School supplies “are really important,” she said. “A lot of kids are able to go to school because we put in pencils — and be sure to put a pencil sharpener in there — and paper, rulers and backpacks.”

Other ideas are hair accessories, T-shirts, socks, jewelry and toothbrushes.

“We’re trying to get everybody to put in a ‘wow item’ — a stuffed animal, a doll, jump rope, soccer ball and pump,” she said.

Items not allowed include breakable, war-related, liquid or food items, except for hard candy.

“They get a booklet called The Greatest Gift, and it’s the Gospel presentation. It’s not what’s in your box; it’s that Christ is here for you,” she said. Recipients are invited to participate in The Greatest Journey, a discipleship program in which children meet with teachers and have the story of Jesus presented to them in their language. Wilson said there is no coercion to participate in the 12-week program.

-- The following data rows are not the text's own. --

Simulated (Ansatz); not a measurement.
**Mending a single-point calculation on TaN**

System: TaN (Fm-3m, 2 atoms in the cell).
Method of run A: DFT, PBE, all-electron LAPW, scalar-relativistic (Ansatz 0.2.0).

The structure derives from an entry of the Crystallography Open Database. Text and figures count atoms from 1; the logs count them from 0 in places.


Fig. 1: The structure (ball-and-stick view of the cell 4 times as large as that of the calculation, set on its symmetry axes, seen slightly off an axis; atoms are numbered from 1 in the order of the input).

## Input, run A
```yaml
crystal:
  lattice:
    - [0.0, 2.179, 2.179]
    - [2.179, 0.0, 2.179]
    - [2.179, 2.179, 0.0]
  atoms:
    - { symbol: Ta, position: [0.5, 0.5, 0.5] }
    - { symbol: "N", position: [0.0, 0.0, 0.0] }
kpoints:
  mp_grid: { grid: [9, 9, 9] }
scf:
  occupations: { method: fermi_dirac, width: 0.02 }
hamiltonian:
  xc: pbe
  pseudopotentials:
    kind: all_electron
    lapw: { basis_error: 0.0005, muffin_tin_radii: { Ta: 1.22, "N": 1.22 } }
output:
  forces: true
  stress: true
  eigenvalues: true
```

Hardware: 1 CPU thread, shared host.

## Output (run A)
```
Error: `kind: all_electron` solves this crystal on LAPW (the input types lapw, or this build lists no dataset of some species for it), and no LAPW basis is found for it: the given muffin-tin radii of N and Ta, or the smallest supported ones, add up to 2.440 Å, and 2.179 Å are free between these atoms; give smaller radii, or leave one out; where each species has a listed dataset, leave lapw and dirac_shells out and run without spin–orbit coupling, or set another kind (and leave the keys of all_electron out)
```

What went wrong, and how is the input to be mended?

“We work with partners in the countries where we deliver them,” she said. “We’re not dropping a shoebox and never seeing their faces again.”

The project has gotten a big boost this year with the opening of the GO Store in The Ministry Center at 766 Harkrider St. in Conway.

Wilson said the store, which stands for Gospel Opportunity, is the brainchild of Erica and Andy Cason of Conway.

“She’s had a heart for this project, and she knows you can spend $25, $30 — or more. She has been buying in bulk all year,” Wilson said of Erica. For example, when flip-flops were on sale in Dollar General, “she cleaned out from here to Missouri,” Wilson said.

“She has done an unbelievable job; I can’t believe all the stuff she’s got in there — school supplies, cups, water bottles, T-shirts — there’s nothing I can think of that I would want to put in a box that she doesn’t have,” Wilson said.

Erica Cason said she and her husband are members of Fellowship Bible Church, and they bought in bulk for church shoebox packing parties.

“We would come across a bunch of deals — 10 of one thing, 20 of another thing,” Cason said. “At some point, you run out of funds to pack shoeboxes for your household.”

They decided to find those bargains and set up a central location for people to purchase the items to pack their shoeboxes.

“Our goal is to make stuff as cheap as possible so people can pack more boxes,” she said. “We just pay for it,” she said. “It’s something my husband and I have taken on as a ministry; it’s something we really believe in.”

She said The Ministry Center is allowing the GO Store to use the space rent-free.

“We have a ton of different stuff — everything from the hygiene items to stuffed animals to school supplies — just something we would consider to be a great deal and a great item,” she said.

Cason said she just reordered “little bitty” bars of soap, which sell for a dime each. She’s already sold 1,000.

One of the Samaritan’s Purse stories Cason said she heard was about a child who was happy to get his own washcloth in a shoebox because he lived in an orphanage where the children had to share a washcloth.

“What’s really stuck with me is there’s a lot of kids who aren’t able to attend school until they get a shoebox to have pencils and paper. That’s just unreal,” she said.

“That kind of stuff and the culture we live in, until you really think about those things outside your daily life, it’s just hard to believe, I guess,” Cason said.

She said the GO Store’s hours are posted on its Facebook page, www.facebook.com/occgostore.

Cason said the GO Store also has shoeboxes, but its supply is running low.

Wilson said the 1,500 empty shoeboxes that volunteers of her church wrapped have been given out. “Anybody can use any kind of shoebox — it does not have to be wrapped. We’re trying not to do boot boxes or big athletic-shoe boxes,” Wilson said. Clear-plastic shoeboxes can be used, too.

Wilson said the shoeboxes must not be taped; a rubber band is suggested to hold the box together. “They will take out any postage donations, and they’ll just look through the box to make sure there’s nothing that won’t clear customs,” she said.

A $7 shipping fee is requested (although that doesn’t really cover the cost, Wilson said), and a check may be made out to Samaritan’s Purse and placed in the box, or the donation can be made online at www.samaritanspurse.org. Wilson said no cash should be put in the box.

Families can send a photo of themselves and include their address. “I usually have a few people call me each year who have heard back [from the recipients],” Wilson said. Her family is sending 12 boxes this year.

Although donating online and getting a label can allow people to track their boxes, this year’s boxes will go to children in Mexico, Wilson said.

The packed boxes will go from Conway to North Carolina for processing, she said, then to Denver, Colorado, to be mailed out of the country.

For more information about the project or on how to pack a box, go to the Samaritan’s Purse website, www.samaritanspurse.org/occ, or contact Wilson at (501) 269-0434.

“I’ve had people calling me all week,” she said. “I think people are getting excited about it; it’s really catching on.”